The police need to do more to tackle animal cruelty across Northern Ireland, a dogs welfare charity has claimed.
Ronnie Milsop of the Dogs Trust was speaking after a dog was tied up and burned to death on a Halloween bonfire in County Tyrone.
The charity says dogs across the province are being mistreated
People attending the bonfire in the Glebe area near Sion Mills on Sunday night tried to rescue the animal, but were beaten back by flames.
However, Mr Milsop said such incidents were merely the tip of the iceberg, and the wider problem needed to be addressed.
"We take in dogs that are very badly treated and this is happening across Northern Ireland," he told BBC News Online on Tuesday.

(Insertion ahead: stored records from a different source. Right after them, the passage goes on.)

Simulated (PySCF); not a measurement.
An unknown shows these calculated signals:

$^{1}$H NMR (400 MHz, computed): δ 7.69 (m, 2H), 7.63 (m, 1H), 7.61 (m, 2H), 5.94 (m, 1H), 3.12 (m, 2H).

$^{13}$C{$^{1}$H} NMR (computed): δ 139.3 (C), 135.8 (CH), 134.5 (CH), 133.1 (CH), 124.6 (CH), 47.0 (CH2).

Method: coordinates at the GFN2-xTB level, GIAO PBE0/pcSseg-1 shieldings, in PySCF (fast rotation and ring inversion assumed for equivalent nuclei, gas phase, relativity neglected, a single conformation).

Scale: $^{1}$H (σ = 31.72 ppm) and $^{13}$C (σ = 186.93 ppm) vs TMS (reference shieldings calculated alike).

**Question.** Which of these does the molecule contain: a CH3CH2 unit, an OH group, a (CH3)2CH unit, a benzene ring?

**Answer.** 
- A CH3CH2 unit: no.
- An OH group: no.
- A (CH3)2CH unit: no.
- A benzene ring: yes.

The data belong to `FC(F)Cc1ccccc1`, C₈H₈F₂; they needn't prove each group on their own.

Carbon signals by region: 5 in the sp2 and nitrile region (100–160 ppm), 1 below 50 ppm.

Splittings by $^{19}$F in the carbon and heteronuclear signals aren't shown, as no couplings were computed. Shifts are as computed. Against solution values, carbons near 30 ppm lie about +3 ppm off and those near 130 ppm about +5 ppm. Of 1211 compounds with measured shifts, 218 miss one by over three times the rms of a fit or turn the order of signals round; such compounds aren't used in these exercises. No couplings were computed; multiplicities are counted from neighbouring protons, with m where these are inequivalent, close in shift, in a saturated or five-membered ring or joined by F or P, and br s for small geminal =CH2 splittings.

"Yes, we should give some space to this poor dog tied to the bonfire and burned to death, but what we need to do is look at the big picture."
Mr Milsop said police officers and new recruits needed to be trained to deal with animal cruelty.
"They are there to actually track these people down," he said.
"We can't rely on voluntary organisations or charities - we need a special department within the police."
Mr Milsop said he realised that police resources were overstretched, but "it is under their jurisdiction, and it has to be taken seriously".
He also called for judges to apply stricter sentencing for offenders "to send out a message that we are taking animal cruelty very seriously in Northern Ireland".
A police spokesman said there was no officer who dealt specifically with animal cruelty.
A dog was tied up and burned on a bonfire
"Anyone who wishes to report any sort of cruelty should call the police and it will be dealt with," he said.
He said the PSNI enforced the Welfare of Animals Act 1972.
"The USPCA can take animals into care on the PSNI's behalf, and the PSNI then goes forward for possible prosecution," he said.
Officers can seek advice from the PSNI's wildlife liaison officer when dealing with cases of animal cruelty, he added.
Mr Milsop said education was important in making people aware of cruelty to dogs.
A qualified teacher is employed by the charity to visit schools and "teach young children how to look after dogs, and critically, teach them what is right and what is wrong".